Asia Institute Tasmania

Op Ed | Talking Point - Tassie needs more mature, nuanced understanding of China


Dr Mark Harrison, Senior Lecturer, School of Humanities

Start Date

16th May 2016 12:00am

End Date

16th May 2016 12:00am

Harrison, M, Op-ed - "Talking Point:  Tassie needs more mature, nuanced understanding of China", The Mercury, 16 May 2016.

Talking Point Image

From left, State Growth Minister Matthew Groom, deputy director general of the Department of Commerce in Fujian Chen Shaohe, Premier Will Hodgman and Liu Mengquian from the Fujian Taxation Bureau.

The Tasmanian Government took another business delegation to China last month. The trip by Premier Will Hodgman and local business representatives overlapped with a national delegation led by Prime Minister Malcolm Turnbull, but it delivered specific outcomes in the Tasmania-Fujian Province relationship.

The Premier launched a Tasmania week in Fujian and Tasmanian produce is now being sold in Fujian supermarkets. A new tourism partnership was established.

Emphasising a provincial level relationship in China is an excellent strategy. The State Government is building a partnership on a manageable scale through regular and institutionalised exchanges.

Fujian is a coastal province with an interest in high-quality food, heritage and tourism, all of which it shares with Tasmania. The relationship is weathering the removal of the governor of Fujian province last year on corruption charges.

The latest delegation from Tasmania comes as the Chinese economy is staging a recovery after significant instability last year. This has been visible in Tasmania's trade data. After four years of steady decline, Tasmanian exports to China rose sharply at the end of last year and total 2015 exports almost equalled the highs of 2012.

The spike in exports has been helped by the China-Australia Free Trade Agreement and the fall in the Australian dollar, but is mostly a testament to enterprising Tasmanian businesses that have capitalised on China's more favourable conditions.

Tasmania's positive export performance is good news, but internationally there has been a notable lack of enthusiasm among global finance and monetary institutions to China's renewed economic momentum.

This is because they recognise China is achieving a short-term economic stimulus by reinflating a credit bubble.

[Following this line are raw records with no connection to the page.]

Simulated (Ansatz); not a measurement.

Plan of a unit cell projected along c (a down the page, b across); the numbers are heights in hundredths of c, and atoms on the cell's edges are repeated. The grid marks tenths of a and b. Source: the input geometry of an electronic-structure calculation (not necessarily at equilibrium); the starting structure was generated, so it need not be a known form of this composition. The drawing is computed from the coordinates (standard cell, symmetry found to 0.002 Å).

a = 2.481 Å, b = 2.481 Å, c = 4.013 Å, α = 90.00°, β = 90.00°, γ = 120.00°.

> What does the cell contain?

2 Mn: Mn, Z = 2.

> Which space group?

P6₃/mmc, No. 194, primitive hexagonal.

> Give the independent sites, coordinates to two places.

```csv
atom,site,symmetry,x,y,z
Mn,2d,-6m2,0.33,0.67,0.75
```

Credit growth reached record highs in the first quarter of 2016 and is twice as fast as China's GDP growth. Global financial institutions are concerned China's policy settings take it further from a resolution of its excess debt and industrial overcapacity.

Although it is possible the Chinese economy may rebalance in an orderly way towards consumption and services, the surge of credit finding its way into another real estate bubble, and loss-making state-owned enterprises increase the chances of a disorderly correction.

The last time China released a huge credit surge to accelerate economic growth was 2009-2010. The Chinese Government panicked in response to the Global Financial Crisis and directed credit on an unprecedented scale into state-owned enterprises, local governments and construction. The economy rebounded in a spectacular fashion.

Perhaps the best response to these challenges is to recognise that meaningful engagement with China does not happen by dreaming of a limitless Chinese market in an Asian century.

In Tasmania at that time, local policymakers saw this brief and dramatic period in China's economic history and read it as a story of limitless growth and opportunity into the future. Rather than seeing a short-term and opportunistic economic policy, they saw China at the centre of an Asian Century for Tasmania.

Now, as Tasmanian businesses benefit from another period of short-term, credit-fuelled economic stimulus in China, policymakers have a second chance to develop a more mature and nuanced understanding of China.

Local policymaking could do more to acknowledge that along with the opportunities in China there is significant economic uncertainty.

We would do well to remind ourselves that China sets economic policies and regulations wholly in its own interests, not Tasmania's.

Local policymaking could also adopt a more circumspect tone to the authority of Xi Jinping. Xi's reasserting the authority of the Chinese Communist Party, with himself as its core, is causing tectonic tensions in China's political system.

In practical terms, a more finessed approach means supporting Tasmanian businesses wanting to balance risk through diversification into other markets, especially Japan and South Korea, with whom Australia has free trade deals, and Taiwan, Tasmania's second largest export market.

Perhaps the best response to these challenges is to recognise that meaningful engagement with China does not happen by dreaming of a limitless Chinese market in an Asian century. Rather, it happens in the everyday, in the professional and personal lives of Tasmanians who build relationships with Chinese colleagues, business partners and friends. For every Tasmanian success story in China, there are Chinese consumers, business partners and government officials who appreciate what Tasmania has to offer and who want the relationship to prosper.

As China faces economic and political challenges, hearing from those many people will become more valuable than ever.

Dr Mark Harrison is Senior Lecturer in Chinese Studies at the University of Tasmania.